This is a delicious topic.
Thanks for hanging in there with me on it.
All right, let's uh let's take some calls on these and various other things in our next segment.
I'm gonna give you a little bit of a lightning round of how of sort of this week, up and down and winners and losers and such on the 2012 feel.
Let's do that next and mix in a few calls in our remaining couple of segments.
Mark Davis filling in for Rush on the EIB network.
It is the Friday Rush Limbaugh show, and that is open line Friday, back to those open lines here in a second.

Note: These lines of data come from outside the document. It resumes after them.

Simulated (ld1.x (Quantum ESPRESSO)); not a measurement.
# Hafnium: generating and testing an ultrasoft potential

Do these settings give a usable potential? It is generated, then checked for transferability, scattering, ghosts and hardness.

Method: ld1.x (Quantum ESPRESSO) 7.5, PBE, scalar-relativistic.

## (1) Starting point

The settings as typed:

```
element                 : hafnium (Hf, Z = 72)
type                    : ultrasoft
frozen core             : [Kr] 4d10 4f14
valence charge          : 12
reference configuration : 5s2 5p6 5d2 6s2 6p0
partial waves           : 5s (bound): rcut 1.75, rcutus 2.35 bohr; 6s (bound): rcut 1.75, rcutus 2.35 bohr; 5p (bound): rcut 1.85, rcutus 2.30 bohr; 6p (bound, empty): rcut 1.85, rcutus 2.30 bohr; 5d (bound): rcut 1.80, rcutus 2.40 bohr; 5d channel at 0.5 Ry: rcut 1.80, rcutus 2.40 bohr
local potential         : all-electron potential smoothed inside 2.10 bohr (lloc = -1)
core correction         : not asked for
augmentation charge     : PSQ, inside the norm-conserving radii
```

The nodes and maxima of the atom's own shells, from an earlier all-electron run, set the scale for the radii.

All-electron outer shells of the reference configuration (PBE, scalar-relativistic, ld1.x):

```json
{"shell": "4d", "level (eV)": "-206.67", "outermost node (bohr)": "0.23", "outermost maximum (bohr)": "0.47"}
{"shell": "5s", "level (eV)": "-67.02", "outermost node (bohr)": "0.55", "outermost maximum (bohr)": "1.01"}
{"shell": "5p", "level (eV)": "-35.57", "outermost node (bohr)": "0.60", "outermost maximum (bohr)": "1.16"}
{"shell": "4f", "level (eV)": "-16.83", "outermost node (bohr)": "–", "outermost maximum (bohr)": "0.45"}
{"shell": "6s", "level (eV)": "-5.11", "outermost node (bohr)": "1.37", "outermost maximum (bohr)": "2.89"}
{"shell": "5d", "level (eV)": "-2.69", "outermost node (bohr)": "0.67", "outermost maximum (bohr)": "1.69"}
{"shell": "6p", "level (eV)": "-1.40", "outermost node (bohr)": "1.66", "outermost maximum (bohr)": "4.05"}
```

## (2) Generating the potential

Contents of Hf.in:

Let's take a quick walk through the various candidates and how their week went on the way to Tampa in the Republican convention next year.
And I have to tell you, there's just there's a little image.
If I close my eyes, I think about it, because it is in his state of Florida, and whether it's you know, Bachman, Romney, Perry, Gingrich Kane, Paul Huntsman, uh whatever.
Uh can't you just close your eyes and see and feel the moment uh uh as as Marco Rubio delivers his uh acceptance speech as the nominee for vice president.
Uh I wouldn't be too broke up if Marco Rubio were be accept accepting the speech, uh delivering the acceptance speech as president as nominee for president, uh, but he shows no signs really of getting in.
One of the things that could be fun to take uh a look at next week, and if if uh if Brother Stein or Brother Belling haven't talked about it a lot by Thursday, when you and I are together again, um are there establishment types uh looking to get Paul Ryan into this race, and that's not a bad thing.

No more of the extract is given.